A spokesperson with IDES told the Better Government Association the agency is “in the early stages of beginning the process to search for and hire a program manager for this project” and is looking to have the program up and running within the next two years.
IDES spokeswoman Rebecca Cisco said it could take one year for the state to secure federal funding available through 2023 to help implement the workshare program. In addition to hiring the program manager, the agency also needs to find a vendor to administer it. After that, she said, IDES anticipates it will take another year to get the program up-and-running on “a general, conservative timeline.”
That means Illinois likely won’t be able to take advantage of an offer under the federal CARES Act to reimburse states for workshare program payouts, Cisco confirmed.
Under that legislation, the federal government will fully reimburse states with workshare programs for compensation benefits through December 31, 2020. Even states without existing programs can benefit, with the federal government offering to chip in at half that rate if they agree to participate temporarily.
According to an April report from the Illinois Economic Policy Institute and the University of Illinois Project for Middle Class Renewal, implementing and promoting the state’s workshare program could save up to 124,000 jobs in Illinois, increase worker income, reduce turnover costs for businesses and save state government up to $1.1 billion in unemployment insurance costs this year alone.
Leaders in business and labor continue to support the program, and the state lawmaker who sponsored the plan that created it has put forward a resolution calling on IDES to act.
Illinois Sen. Steve Stadelman of Caledonia told us he wants to know why Illinois can’t tap into the partial reimbursement for short-time compensation available to states that don’t already have workshare programs.

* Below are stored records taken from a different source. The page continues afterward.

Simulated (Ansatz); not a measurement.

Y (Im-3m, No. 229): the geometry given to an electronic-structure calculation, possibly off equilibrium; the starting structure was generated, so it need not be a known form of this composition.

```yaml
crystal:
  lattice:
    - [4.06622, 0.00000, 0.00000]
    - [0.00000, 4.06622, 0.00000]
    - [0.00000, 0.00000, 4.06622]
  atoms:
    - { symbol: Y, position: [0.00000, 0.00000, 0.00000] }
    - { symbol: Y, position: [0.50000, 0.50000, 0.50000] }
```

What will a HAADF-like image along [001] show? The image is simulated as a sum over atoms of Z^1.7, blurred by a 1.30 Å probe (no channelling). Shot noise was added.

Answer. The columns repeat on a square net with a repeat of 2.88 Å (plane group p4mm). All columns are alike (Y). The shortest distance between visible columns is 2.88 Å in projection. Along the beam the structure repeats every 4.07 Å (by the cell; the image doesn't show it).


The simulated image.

“There’s an apparent lack of urgency with IDES to move ahead with this program,” he said. “It’s been hard to get answers.”
We asked Cisco why the process for launching workshare is projected to take so much longer than it took Illinois to institute a program for independent contractors to apply for unemployment insurance.
“It’s not an add-on to the current system,” Cisco said. “It would be a completely new system that would have to be built.”